作者rehtra (武英殿大學士爾雅)
看板book
標題Re: [分享]No Country for Old Men
時間Tue Aug 23 04:32:19 2005
THE ARTS/CULTURAL DESK
BOOKS OF THE TIMES; On the Loose in Badlands: Killer With a Cattle Gun
By MICHIKO KAKUTANI
Published: July 18, 2005, Monday
No Country for Old Men
By Cormac McCarthy
309 pages. Alfred A. Knopf. $24.95
Cormac McCarthy's latest novel, ''No Country for Old Men,'' gets off to a
riveting start as a sort of new wave, hard-boiled Western: imagine Quentin
Tarantino doing a self-conscious riff on Sam Peckinpah and filming a fast,
violent story about a stone-cold killer, a small-town sheriff and an average
Joe who stumbles across a leather case filled with more than $2 million in
hot drug money.
Intercut with this gripping tale, however, are the sheriff's portentous
meditations on life and fate and the decline and fall of Western civilization.
These lugubrious passages, reminiscent of the most pretentious sections of
earlier McCarthy novels like ''The Crossing,'' gain ascendancy as the book
progresses and gradually weigh down the quicksilver suspense of the larger
story.
Sheriff Bell, we learn, is haunted by a ''Lord Jim''-like episode from
his past. Although he won a bronze star during World War II, he was guilty
of an act of cowardice that contributed to the deaths of many men in his unit.
Ever since then, he has been trying to make amends, looking upon his job as
sheriff as a second chance to prove himself.
Mr. McCarthy has always vascillated between clean, Hemingwayesque prose
and pseudo-Faulknerian grandiloquence, and in this novel, he makes poor
Bell the mouthpiece of his most ponderous, sentimental and high-falutin'
musings. Bell blathers on about how the country is changing for the worse,
how there has been a decline in good manners and a rise in horrendous crimes,
how people nowadays ''dont have no respect for the law'' -- -- ''dont even
think about the law.'' ''Any time you quit hearin Sir and Mam,''he observes,
''the end is pretty much in sight.'' Certainly the current case that Bell
is investigating is a particularly nasty bit of business: out in the border
country near Mexico, half a dozen bodies have been found, along with a dead
dog and signs of a missing heroin stash. To make matters worse,a mounting
number of deaths appear to be related to this massacre -- beginning with
the strangling of a sheriff's deputy by an escaped prisoner who proceeds
to hijack a car and kill its driver on his way to committing even bloodier
and more senseless deeds.
This escaped prisoner is named Chigurh, and like the mad, nihilistic Judge
Holden in ''Blood Meridian,'' he embodies the violence and evil that
Mr. McCarthy sees at the heart of the human enterprise -- the conviction,
as the judge put it, that the only man who has truly lived is the ''man who
has offered up himself entire to the blood of war, who has been to the floor
of the pit and seen horror in the round and learned at last that it speaks
to his inmost heart.''
Chigurh's favorite means of killing is a pneumatic air gun (like those
used in cattle stockyards) that shoots a plunger into a man's brains. He
has a sadistic taste for taunting his victims before he kills them and
likes to think of himself as adhering to some sort of ancient Hobbesian
code of war.His grisly killing spree is chronicled by Mr. McCarthy with
a keen sense of verisimilitude, made up in equal parts of chilling technical
detail and an almost lyrical appreciation of the ritual of bloodshed.

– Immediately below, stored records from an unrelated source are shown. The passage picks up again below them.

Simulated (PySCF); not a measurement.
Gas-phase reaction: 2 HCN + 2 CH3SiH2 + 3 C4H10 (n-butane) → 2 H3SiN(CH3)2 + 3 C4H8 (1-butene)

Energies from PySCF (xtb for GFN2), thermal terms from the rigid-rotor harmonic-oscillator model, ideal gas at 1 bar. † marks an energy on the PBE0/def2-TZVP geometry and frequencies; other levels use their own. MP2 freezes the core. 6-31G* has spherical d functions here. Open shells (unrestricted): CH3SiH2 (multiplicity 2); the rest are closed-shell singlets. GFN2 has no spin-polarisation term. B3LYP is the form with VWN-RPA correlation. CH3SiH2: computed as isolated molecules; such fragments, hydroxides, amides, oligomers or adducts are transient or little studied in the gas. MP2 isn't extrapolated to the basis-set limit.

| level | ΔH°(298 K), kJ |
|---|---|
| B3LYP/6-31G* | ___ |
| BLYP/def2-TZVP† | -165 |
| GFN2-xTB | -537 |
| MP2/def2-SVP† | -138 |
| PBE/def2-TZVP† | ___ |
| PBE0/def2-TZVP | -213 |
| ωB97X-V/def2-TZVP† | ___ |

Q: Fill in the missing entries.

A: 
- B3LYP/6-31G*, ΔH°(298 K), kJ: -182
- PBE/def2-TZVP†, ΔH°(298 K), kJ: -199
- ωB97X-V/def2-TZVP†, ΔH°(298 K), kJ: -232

''There's no one alive on this planet that's ever had even a cross word
with him,'' says one character who's made the acquaintance of Chigurh.
''They're all dead. These are not good odds. He's a peculiar man.
You could even say that he has principles. Principles that transcend money
or drugs or anything like that.'' The man on the run from Chigurh is a
Vietnam veteran named Llewelyn Moss, a man who plays a similar role in this
novel to that of John Grady in ''All the Pretty Horses'' and ''Cities of
the Plain'' -- someone with whom the reader can sympathize and root for
in his quixotic and seemingly doomed quest. In this case, that quest means
getting away with the money he's found at the shootout scene and starting
a new life with his beloved wife some place far away. It is also a quest
that involves crossing and recrossing the Mexican border -- that most
metaphorical of Maginot lines in Mr. McCarthy's fiction -- in an effort
to elude Chigurh,the authorities and all the other people who might be
pursuing him.
Mr. McCarthy turns the elaborate cat-and-mouse game played by Moss and
Chigurh and Bell into harrowing, propulsive drama, cutting from one
frightening, violent set piece to another with cinematic economy and
precision. In fact, ''No Country for Old Men'' would easily translate to
the big screen so long as Bell's tedious, long-winded monologues were left
on the cutting room floor -- a move that would also have made this a
considerably more persuasive novel.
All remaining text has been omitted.